NVIDIA is looking for a Senior System Software Engineer for its AI Data Platform. You will design, build, and optimize highly scalable and reliable automation systems that ensure the peak performance and seamless deployment of NVIDIA's core software offerings across a diverse global ecosystem, directly impacting how AI models are validated and delivered.
What You'll Do
- Develop efficient infrastructure and tools for automating complex software processes.
- Implement advanced test harnesses, benchmarking frameworks, and analytical tools to rigorously characterize and optimize software and hardware performance.
- Apply deep knowledge of operating systems, kernel internals, device drivers, memory management, storage, networking, and high-speed interconnects to build and troubleshoot highly performant systems.
- Work with engineering teams to understand needs, define requirements, and deliver efficient solutions.
- Set performance goals, monitor feedback, analyze data, and make continuous improvements for system reliability.
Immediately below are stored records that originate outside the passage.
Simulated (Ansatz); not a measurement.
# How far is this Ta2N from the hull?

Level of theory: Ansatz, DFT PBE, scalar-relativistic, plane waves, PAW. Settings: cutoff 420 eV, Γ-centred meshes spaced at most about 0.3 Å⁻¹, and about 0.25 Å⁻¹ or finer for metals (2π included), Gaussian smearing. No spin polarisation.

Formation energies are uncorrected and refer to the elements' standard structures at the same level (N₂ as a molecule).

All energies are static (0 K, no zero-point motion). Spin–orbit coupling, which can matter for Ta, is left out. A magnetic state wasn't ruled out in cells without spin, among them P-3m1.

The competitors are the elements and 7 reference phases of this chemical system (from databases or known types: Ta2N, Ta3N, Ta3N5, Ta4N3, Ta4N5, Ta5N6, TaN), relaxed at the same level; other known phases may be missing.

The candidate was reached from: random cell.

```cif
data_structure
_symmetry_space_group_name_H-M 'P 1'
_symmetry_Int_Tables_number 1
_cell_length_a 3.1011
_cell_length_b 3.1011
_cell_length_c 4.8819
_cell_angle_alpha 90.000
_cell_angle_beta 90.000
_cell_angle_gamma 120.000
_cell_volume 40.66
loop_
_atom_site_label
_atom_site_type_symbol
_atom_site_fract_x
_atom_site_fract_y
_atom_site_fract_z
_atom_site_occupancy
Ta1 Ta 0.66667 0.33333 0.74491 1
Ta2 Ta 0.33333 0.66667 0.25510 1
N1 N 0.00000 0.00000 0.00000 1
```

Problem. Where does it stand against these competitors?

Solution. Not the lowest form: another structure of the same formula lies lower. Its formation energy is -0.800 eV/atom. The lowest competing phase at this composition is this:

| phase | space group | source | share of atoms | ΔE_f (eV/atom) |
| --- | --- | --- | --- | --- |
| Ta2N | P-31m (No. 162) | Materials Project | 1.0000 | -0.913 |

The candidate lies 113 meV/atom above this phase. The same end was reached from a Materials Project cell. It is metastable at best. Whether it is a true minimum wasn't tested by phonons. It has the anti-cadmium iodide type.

- Contribute to defining technical strategies and roadmaps for platform automation initiatives.
What We're Looking For
- Bachelor's or equivalent experience in Computer Science, Computer Engineering, or a related technical field, or Master's degree or equivalent experience.
- 5+ years of industry experience in software development, focusing on infrastructure, distributed systems, automation, and/or performance engineering.
- Proven ability to develop robust tools and automation using programming languages such as C++, Python, or Go.
- Experience with operating system internals, device drivers, memory management, and debugging performance issues in complex compute applications.
- Experience in designing, building, and operating large-scale distributed systems, with knowledge of networking protocols, cluster management, and high-performance interconnects.
- Experience building and maintaining automated testing, benchmarking, and continuous integration/continuous deployment pipelines.
- Outstanding analytical, problem-solving, and debugging skills, with a track record of resolving complex technical challenges.
- Excellent interpersonal and communication skills, with the ability to articulate complex technical concepts to diverse audiences and collaborate effectively across teams.
Nice to Have
- Experience optimizing performance for AI/Machine Learning workloads, especially inference applications, on diverse hardware platforms.
- Prior experience building or contributing to large-scale compute infrastructure solutions in cloud environments or on-premises data centers.
- Experience with containerization and orchestration technologies, such as Docker and Kubernetes.
- Familiarity with performance profiling tools and methodologies for hardware and software systems.
- Track record of driving significant efficiency gains or architectural improvements in large-scale systems.
Technical Stack
- C++
- Python
- Go
- Docker
- Kubernetes
Benefits & Compensation
- Highly competitive salaries
- Comprehensive benefits package
NVIDIA is committed to fostering a diverse work environment and proud to be an equal opportunity employer. As we highly value diversity in our current and future employees, we do not discriminate (including in our hiring and promotion practices) on the basis of race, religion, color, national origin, gender, gender expression, sexual orientation, age, marital status, veteran status, disability status or any other characteristic protected by law.